Parsing strings with toInt
and friends - toByte
, toShort
, toLong
, toFoat
and toDouble
have some deficiencies.
First off, they’re not safe: they throw NumberFormatException
s in the failure case. They can be wrapped with try/catch
or Try
, but that’s not great either. It leads not only to boilerplate, but it also makes the failure case orders of magnitude slower than the success case.
Second off, they’re not very performant. A little know feature of them is that they are able to handle not only the “normal” 0-9, but also all other BMP unicode scripts that represent digits. The handling of those additional characters results in up to a factor 2 in performance loss over an implementation that only handles the “normal” 0-9 digits, according to @Ichoran
That makes the current versions of these methods suboptimal for almost all use cases. If you want to parse a large file with billions of numbers, and crash if your data file is corrupt with no hope for recovery, you will almost always prefer the faster version, and forgo being able to parse the more esoteric digits.
If you have some parsing task that can reasonably be expected to fail, you want to have a safe interface that returns Option
. I suggest splitting the current implementations in two, to better meet those two use cases.
-
For the billions of rows or otherwise fail use case, a fast, unsafe variation, which would not be able to parse the more esotheric digits, but would be about 2 times faster in the success case
-
For the safe and solid general purpose use case a safe,
Option
returning, all BMP scripts parsing variation, which would be a bit slower than the current toInt (and friends) in the success case, and a lot faster in the failure case.

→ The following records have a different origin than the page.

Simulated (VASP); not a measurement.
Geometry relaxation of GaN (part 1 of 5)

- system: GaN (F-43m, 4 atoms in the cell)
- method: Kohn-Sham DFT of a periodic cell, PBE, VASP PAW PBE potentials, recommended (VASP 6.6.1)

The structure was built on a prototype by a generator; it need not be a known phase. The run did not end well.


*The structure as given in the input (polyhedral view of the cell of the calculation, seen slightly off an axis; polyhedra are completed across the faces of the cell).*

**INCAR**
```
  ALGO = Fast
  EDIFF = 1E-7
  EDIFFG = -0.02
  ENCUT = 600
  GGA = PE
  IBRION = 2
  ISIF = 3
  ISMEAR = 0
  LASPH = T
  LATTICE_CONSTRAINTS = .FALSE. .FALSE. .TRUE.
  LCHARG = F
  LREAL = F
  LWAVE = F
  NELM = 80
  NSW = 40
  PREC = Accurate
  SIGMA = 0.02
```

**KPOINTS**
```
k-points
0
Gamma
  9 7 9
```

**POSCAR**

I have an implementation for the Option returning integral types which I’m happy to submit a PR for. I don’t have an implementation yet for the floating point formats, nor for the fast unsafe methods yet. I’m fairly confident I should be able to write the fast ones, but I don’t think I’ll be able to get parsing the floating point ones right - parsing floating point and returning the same results as the current (delegated to Java) implementation, including all corner cases is really hard, probably too hard for me - other than wrapping them with try/catch, which gives the nicer interface, but still suffers the performance interface for the failure case.
This post aims to get the ball rolling on discussing whether this is what we want, and if so, what scala version it could target. Making the current versions fast would be a breaking change for everyone who currently uses them to parse digits in non-latin scripts. Adding the safe options breaks forward compatibility. That makes me think that 2.13 is the earliest this could be done.